Review of Property investments Too good to be true: Property deals that turned sour
SINGAPORE – The Advertising Standards Authority of Singapore (ASAS) is tightening its rules on property advertisements here. The change is aimed at foreign property developers. Here’s a look at several deals that have gone sour for investors here.
London-based EcoHouse enticed many investors with its unique proposition of investing in social housing in Brazil as part of the government’s low-cost programme My House, My Life.
Investors were asked to shell out at least £23,000 ($47,150) per unit to help fund EcoHouse’s development in exchange for an impressive 20 per cent fixed rate of return for a 12-month contract.
The scheme reportedly attracted over 2,000 investors globally, while at least 800 people in Singapore were said to have ploughed about $65 million into the scheme since 2011.
Initially, investment returns were paid promptly but concerns about EcoHouse’s legitimacy started to emerge last year when investors did not receive payments on time.
After its Singapore office was abruptly closed down last August, the Brazilian government said that EcoHouse had no links with the country’s social housing scheme. EcoHouse subsequently filed for voluntary winding-up in Britain.
Reports against EcoHouse have been filed with the Commercial Affairs Department (CAD), and a class-action suit has also been lodged in Brazil by a group of more than 100 Singapore investors.
Hotel and student hostel projects in Britain
About 200 Singaporeans are facing the prospect of losing about $20 million after investing in botched hotel and student hostel projects in Britain.
They had bought units in nine projects by British property developer Key Homes, which became insolvent and was put into administration last year.

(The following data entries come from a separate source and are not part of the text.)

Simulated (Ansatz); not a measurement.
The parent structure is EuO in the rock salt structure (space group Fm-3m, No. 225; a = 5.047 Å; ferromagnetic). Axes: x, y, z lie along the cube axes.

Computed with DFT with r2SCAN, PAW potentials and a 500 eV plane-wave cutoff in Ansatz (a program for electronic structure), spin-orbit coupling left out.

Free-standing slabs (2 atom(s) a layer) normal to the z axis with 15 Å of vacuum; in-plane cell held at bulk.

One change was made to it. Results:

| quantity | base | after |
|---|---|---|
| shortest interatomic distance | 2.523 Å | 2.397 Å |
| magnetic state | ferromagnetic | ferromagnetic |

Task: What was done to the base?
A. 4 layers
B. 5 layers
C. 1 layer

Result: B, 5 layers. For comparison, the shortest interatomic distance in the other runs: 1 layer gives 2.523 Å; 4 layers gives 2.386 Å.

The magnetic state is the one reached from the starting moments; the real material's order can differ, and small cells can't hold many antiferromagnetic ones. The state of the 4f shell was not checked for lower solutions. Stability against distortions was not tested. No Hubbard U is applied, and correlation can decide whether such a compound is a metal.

Many of the investors are aged 40 and older with a number using their Central Provident Fund savings to buy these housing projects.
A group of 30 Singaporeans are looking to reclaim their losses by suing the lawyers who had represented them in the multimillion-dollar venture. The suit will be filed next month.
They are alleging that the firms did not inform them about the risks of the investments.
PT Magic Kingdom Island Resort Paradise, Indonesia
In 2002, 1,000 Singaporeans who paid up to $3,800 each to join Indonesian country club PT Magic Kingdom Island Resort Paradise were left stranded when the club went bankrupt. Despite collecting about $2 million, the club never started the resort project.
Villa Temasek, Indonesia
In 2001, about 90 Singaporeans who paid $16,000 for units in the Villa Temasek development in Bintan lost their money after the developer disappeared before work was completed.
Anjung Seri Condominium, Johor Baru
In 1995, some 37 Singaporeans paid between RM150,000 ($55,566 in current day conversions) and RM400,000 for apartments at the 199-unit Anjung Seri Condominium in Johor Baru. Two of the five blocks were left uncompleted because the developer ran into funding problems.